---- — State transportation officials don’t seem to have any good explanation for the delay in reconstructing one of the region’s most dangerous intersections. Let’s hope the delay doesn’t cost drivers anything more than lost commuting time.
Work on rebuilding the Interstate 93 rotary in West Methuen was originally slated to begin this fall. But the project has fallen behind schedule and is now over-budget. The state Department of Transportation just sent out requests for bids on Aug. 17, so there is no chance of work beginning this year. The contractor will not be selected until mid-November. Construction is now scheduled to start in April 2014 and will take three years to complete.
The cost estimate for the project has increased from $70 million to $77.8 million.
DOT spokesman Mike Verseckes told reporter Brian Messenger that the project schedule was delayed when designers decided to add “metallized steel beams” under the I-93 bridge to help reinforce the structure and protect it from corrosion.
“There were some last-minute additions,” said Verseckes. “It’s not the kind of thing we want rushed out the door.”
A change in one detail shouldn’t be enough to delay an entire project of this scope.
And the work is needed. According the DOT, the rotary has an accident rate that is 7.2 times greater than the state average. From 2007 to 2009, the area around the rotary saw 650 accidents, more than double the number of crashes at any other location in the area. The approaches to the rotary often operate at a “failing” level of service during peak morning and afternoon rush hours.
Studies first began to cite the need to rebuild the intersection in 2001. The state began considering redesigns in 2008.
The state plans to replace the rotary that links I-93 with Routes 110 and 113 with a partial cloverleaf design that will include new traffic signals and access ramps. The redesigned intersection should improve safety and traffic flow. State and federal funds will pay for the project with federal taxpayers footing 80 percent of the bill.
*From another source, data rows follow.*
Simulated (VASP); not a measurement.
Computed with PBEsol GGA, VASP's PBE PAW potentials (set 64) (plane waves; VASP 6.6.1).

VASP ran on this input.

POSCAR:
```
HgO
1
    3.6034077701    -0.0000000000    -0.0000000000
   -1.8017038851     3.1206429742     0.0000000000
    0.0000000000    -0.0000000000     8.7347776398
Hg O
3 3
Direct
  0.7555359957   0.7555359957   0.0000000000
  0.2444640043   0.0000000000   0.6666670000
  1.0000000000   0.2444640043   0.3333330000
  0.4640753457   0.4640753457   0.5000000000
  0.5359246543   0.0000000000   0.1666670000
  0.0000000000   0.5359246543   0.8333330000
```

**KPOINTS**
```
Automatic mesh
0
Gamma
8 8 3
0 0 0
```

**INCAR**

The new interchange design will include a new northbound off-ramp from I-93 to Routes 110 and 113 west. The southbound off-ramp from I-93 will be realigned, and a new on-ramp to I-93 South will be built from Route 110 and 113 west.
Wide road shoulders will be added to Routes 110 and 113 to accommodate bicycle traffic and improvements will be made at seven nearby intersections. Noise barriers will be installed along Noyes Street, Smith Avenue and Cherry Hill Circle.
The project will force the state to acquire four homes by eminent domain. The project is also expected to spark development along the Route 110 corridor.
It has been a dozen years since the need to rebuild this intersection was first identified and five years since the state began looking at designs. Once construction begins, it will drag on for three years more.
It’s time to get this project moving. I-93 is one of the major commuter routes in eastern Massachusetts and the Methuen intersection is one of the primary access points to it. This dangerous and congested intersection is one that not only inconveniences drivers but also puts their safety at risk.